Jones moves to suppress a photographic identification made of him by Louise Simonetii, an employee of the Southtrust Bank in Birmingham, Alabama, that was made from a third photospread (#1C). He challenges the identification as impermissibly suggestive on the same grounds raised in his original motion to suppress the identifications made from photospreads #1A and #1B. (See Memorandum Opinion and Order of April 9, 1986 at 15-16). After reviewing photospread #1C, I find that its composition is not unduly suggestive for the reasons stated in my earlier opinion in connection with photospreads #1A and #1B. The suggestiveness concern I did express in that opinion, based on the manner in which photospreads containing Jones picture may have been presented to witnesses also viewing photospreads containing Blackmon's picture, does not arise in respect of photospread #1C. (See report of FBI Special Agent Joseph V. Walsh, Jr. dated November 26, 1985 attached to letter of AUSA Weiss to defense counsel dated May 7, 1986).
The motion is denied.
Blackmon claims that statements made by government agents to witnesses who have identified him from photospreads, suggesting that their pretrial identifications were correct, have impermissibly "tainted" those identifications. The statements to which he objects are contained in letters from FBI Supervisory Special Agent Gregory Dean Meacham to the various alleged victims of the confidence scheme. In a letter addressed to the victim herself, Meacham states: "Your testimony in this matter is critical in successfully prosecuting the individuals who have defrauded you." A second enclosed letter states in pertinent part: "The Federal Bureau of Investigation (FBI) has apprehended the perpetrators and is attempting to bring them to trial in June, 1986." Blackmon contends that for the reasons set forth in United States v. Jarvis, 560 F.2d 494, 500 (2d Cir. 1977), cert. denied, 435 U.S. 934, 55 L. Ed. 2d 532, 98 S. Ct. 1511 (1978), the Government's conduct has created a danger of irreparable taint by suggesting to individual victims who have made identifications that their choice was correct, and by giving each witness the impression that other witnesses have identified the same persons. The Government has not responded to this claim.

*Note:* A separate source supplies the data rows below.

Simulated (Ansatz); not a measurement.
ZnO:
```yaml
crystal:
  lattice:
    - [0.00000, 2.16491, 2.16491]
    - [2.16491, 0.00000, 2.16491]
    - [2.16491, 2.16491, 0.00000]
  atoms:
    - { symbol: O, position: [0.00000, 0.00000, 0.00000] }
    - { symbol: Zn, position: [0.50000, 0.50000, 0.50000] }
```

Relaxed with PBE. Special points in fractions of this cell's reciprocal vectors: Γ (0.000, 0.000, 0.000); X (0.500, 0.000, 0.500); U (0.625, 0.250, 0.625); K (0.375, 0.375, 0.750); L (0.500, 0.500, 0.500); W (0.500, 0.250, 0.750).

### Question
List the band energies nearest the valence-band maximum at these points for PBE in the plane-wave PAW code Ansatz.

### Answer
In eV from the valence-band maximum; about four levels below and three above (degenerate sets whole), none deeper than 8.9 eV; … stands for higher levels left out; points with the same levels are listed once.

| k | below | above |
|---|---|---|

In Jarvis, the Second Circuit expressly stated that it "do[es] not approve the practice apparently employed here by the FBI of informing potential witnesses of the 'correctness' or 'incorrectness' of their pretrial identifications. Such practices might well so taint an identification as to require reversal." 560 F.2d at 500. However, the Jarvis court noted, "no significant likelihood of misidentification" arises from such improper comments reinforcing an initial identification, with regard to that identification or identifications subsequently made by that witness, if the initial identification was "certain." Id. at 499.
Blackmon was identified by two victim witnesses: Gloria Rosenfeld and Hadassah Feit. The New York City Special Frauds Squad detective who obtained Ms. Rosenfeld's identification of Blackmon has submitted an affidavit stating that Rosenfeld "said that the photograph of Blackmon had a 90% resemblance to Frank Roberts, the other individual whom she encountered on the street." (Condon affidavit dated April 21, 1986 at para. 4). As the Government itself admits, this constitutes a "less than positive identification." (Letter of AUSA Weiss to defense counsel dated April 23, 1986). An evidentiary hearing to explore the possibility of taint due to the Government's improper reinforcing comments of Ms. Rosenfeld's identification is therefore required. In contrast, the affidavit of the FBI Special Agent who obtained Feit's identification of Blackmon states unequivocally: "Mrs. Feit positively identified Derek Blackmon as the chauffeur Ricky Davis whom she had previously described as having participated in the confidence scheme that defrauded her of $200,000, and with whom she had been in close contact over a period of approximately four days." (Roth affidavit dated May 7, 1986 at para. 3). Since no substantial likelihood of misidentification arises from such a certain initial identification, Jarvis, supra, no evidentiary hearing is required in respect of Ms. Feit's identification.
Motion to Suppress Voice Spread Identifications
During the course of an undercover investigation into the confidence scheme charged in the indictment, the Government tape-recorded a number of telephone conversations between police officer Peggy Hopkins, acting in her undercover capacity as an intended victim of the scheme, and a "Mr. Goldberg," who the Government contends was Sidney Jones. A portion of one of those tape-recorded conversations was transcribed. Five men were then chosen to play the part of "Mr. Goldberg" by reading his part from the transcript while Ms. Hopkins recreated her role as the intended victim. Each recreated conversation took place, as did the original, over the telephone, and each was tape-recorded.
A "voice spread" was then created using the original recording and the five newly-created recordings. All six tapes were played for a number of the victims. The original recording, on which Jones voice is allegedly heard, was always played fourth. The victims were instructed to say nothing until they had heard all six tapes. All of the victims who heard the tape identified the voice in the fourth recording "with levels of certainty ranging from tentative to definite." (Affidavit of Richard V. Roth, FBI Special Agent dated May 12, 1986 at para. 7).
Jones moves for suppression of those identifications, claiming that the voice spread was so impermissibly suggestive that it gave rise to a substantial likelihood of irreparable misidentification in violation of his due process rights. Simmons, supra, 390 U.S. 377.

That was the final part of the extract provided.